No. 2 – May 2004, Buenos Aires
December 20, 2001 changed everything: the crisis that had already been in place for decades was accelerated and new inhabitants began to circulate. Art began to live moments of unusual enthusiasm, with exhibitions in new spaces that began to cover the shortcomings of the traditional galleries and were a relief in the face of the malaise, with a neo-seventies feel.
With the new moldings of the building designed by Le Monier in 1927, Zabaleta/Lab, the new gallery managed by Hernan Zavaleta, was inaugurated on March 25. “A laboratory of contemporary art,” as Clara Caputo says, the director’s assistant. His style: young lover of antiques, of the 20s of the last century, of exquisite refinement, jacket, tie and that pale skin tone that makes him look like a character out of a novel by Oscar Wilde. It presents itself with exhibitions of the French Sigismond de Vajay (1972) and the Argentine Silvia Gurfein (1959). Gurfein’s exhibition is titled El oído (The Ear), and alludes to the musical reminiscences of colors, following in the footsteps of research on the subject done by artists such as Kandinsky. She uses horizontal and elongated formats that are installed on the wall like a pentagram. Lines that emerge from the superimposition of layers of paint, which are then revealed by a scraping. She takes the color of the paintings she is most interested in from the history of art, and breaks them down into a pictorial writing of lines, rhythms, pauses, silences and intervals.
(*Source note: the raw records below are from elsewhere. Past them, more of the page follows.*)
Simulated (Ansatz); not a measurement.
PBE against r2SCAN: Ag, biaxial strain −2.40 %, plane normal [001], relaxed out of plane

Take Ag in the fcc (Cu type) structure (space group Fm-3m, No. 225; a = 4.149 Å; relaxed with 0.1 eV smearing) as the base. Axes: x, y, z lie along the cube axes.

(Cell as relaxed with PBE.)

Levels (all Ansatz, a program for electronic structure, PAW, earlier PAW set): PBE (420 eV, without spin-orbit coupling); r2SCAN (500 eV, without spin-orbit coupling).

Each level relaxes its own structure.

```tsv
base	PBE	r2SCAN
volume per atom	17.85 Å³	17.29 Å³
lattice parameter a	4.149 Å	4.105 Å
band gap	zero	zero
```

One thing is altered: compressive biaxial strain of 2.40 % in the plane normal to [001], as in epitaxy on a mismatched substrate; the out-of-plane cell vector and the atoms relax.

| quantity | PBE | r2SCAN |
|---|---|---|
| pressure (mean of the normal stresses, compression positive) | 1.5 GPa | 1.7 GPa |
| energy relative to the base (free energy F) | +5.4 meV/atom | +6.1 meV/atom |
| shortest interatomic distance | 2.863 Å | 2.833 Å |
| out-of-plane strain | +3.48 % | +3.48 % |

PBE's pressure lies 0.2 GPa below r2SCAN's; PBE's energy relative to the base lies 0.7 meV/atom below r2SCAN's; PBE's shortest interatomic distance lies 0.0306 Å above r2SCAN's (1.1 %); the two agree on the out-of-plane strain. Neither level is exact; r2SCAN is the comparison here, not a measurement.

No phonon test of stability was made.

Mixing the times of painting and music, the artist says that “Painting for me is to place myself at the moment of intersection between the high speed of my musical mind and the slow ancestral time of oil painting. The time machine”.
A techno gallery
In an area also full of sixties history, Alberto Sendrós installed his own gallery. Oreo dandy with a sporty profile, jeans, sneakers and all the ingredients to not go unnoticed. He is young, cultured, very tall, muscled, dark complexion. Closer to a rave than to the Colon Theater, he was a collector and now he has decided to transmit his desire to own paintings to those who are willing to pass by his gallery. Located in the strategic Pasaje Tres Sargentos, near Bar Baro, where Jorge de la Vega painted the windows of the mythical bar that in the late 60’s Luis F. Noé set up, and which was the meeting place for artists and intellectuals of the time. The gallery has a techno and stripped down style, like a New York warehouse. It exhibits Sanacabeza, a group of artworks by Beto De Volder (1962), which are pieces that result from cutting out wooden decorative fragments, painted in different colors and placed with magnets on metal supports. The idea is to play with the work and for the viewer to participate by assembling his or her own model.
Dada and surrealism
If in the Renaissance Leonardo Da Vinci wrote “Painting is a mental thing”, we should rethink today what we mean when we talk about conceptual art. Nothing better than going to Malba (Buenos Aires Museum of Latin American Art) to see the exhibition “Soñando con los ojos abiertos” (Dreaming with open eyes). It consists of more than 200 pieces of dada and surrealist art. The exhibition is set with a historical and educational intention. It is recommended to pay close attention to the dates. When Duchamp sets the bicycle wheel on a stool it is 1913, and he strongly declares that it is anti-art. And he even goes further. It is not “original” but multiple, a manufactured object (which he baptizes readymade) and yes, as opposed to the typical phrase “I can do it”, let’s see if anyone does something as forceful today. And it is not about criticizing the past, but, on the contrary, reinterpreting it. What better than to grab a reproduction of the Mona Lisa and draw a beard and mustache on it. He uses a play on words and titles it L.H.O.O.Q. (She’s Got a Warm Butt)… warm from sitting in the Louvre wondering what so many people are crowding around to see her. The mockery is about the circuit it legitimizes, and not about Leonardo, whom the artist admires. Man Ray’s photographic documentation looks like the future that has already arrived, and without computers or digital tricks. Duchamp photographed by Man Ray, dressed as Rrose Sélavy, his “female alter ego” in 1920, is still today a kick in the scandal not only to the bourgeois, as they claimed at the time. This exhibition requires visiting it without solemnity, to remember the humor with which they worked as a team, and for that reason it is a good idea to go to the film cycle with films by Buñuel among others.
From Tucumán to Buenos Aires
Another new gallery just opened in this noisy city of Buenos Aires. In Pasaje Bollini, Daniel Abate set up his shop on the street with the production of Sandro Pereira from Tucumán. This artist portrays himself in an almost cartoonish way, from the very small size to the gigantic Sánguche de milanesa (Milanesa sandwich), a sculpture of enormous proportions, which was the great success of arteBA 2001. The artist has just won a scholarship to study with Kuitca in the Rojas program from the Buenos Aires University (UBA)..
Love stories
Ana Gallardo presents the exhibition Tía Rosita (Aunt Rosita) in Room 11 of the Recoleta Cultural Center. It is an artwork that reconstructs a love story, with videos, photos and drawings on the wall.
Portraits
Portraits for two at Sonoridad Amarilla. Frontal and enigmatic, cut out on a white background in Verónica Sanes’ paintings. The more than reduced format (7x7cm.) is used in the portraits of Rosalba Mirabella, who notably covers the walls of the room with an installation of her 105 paintings.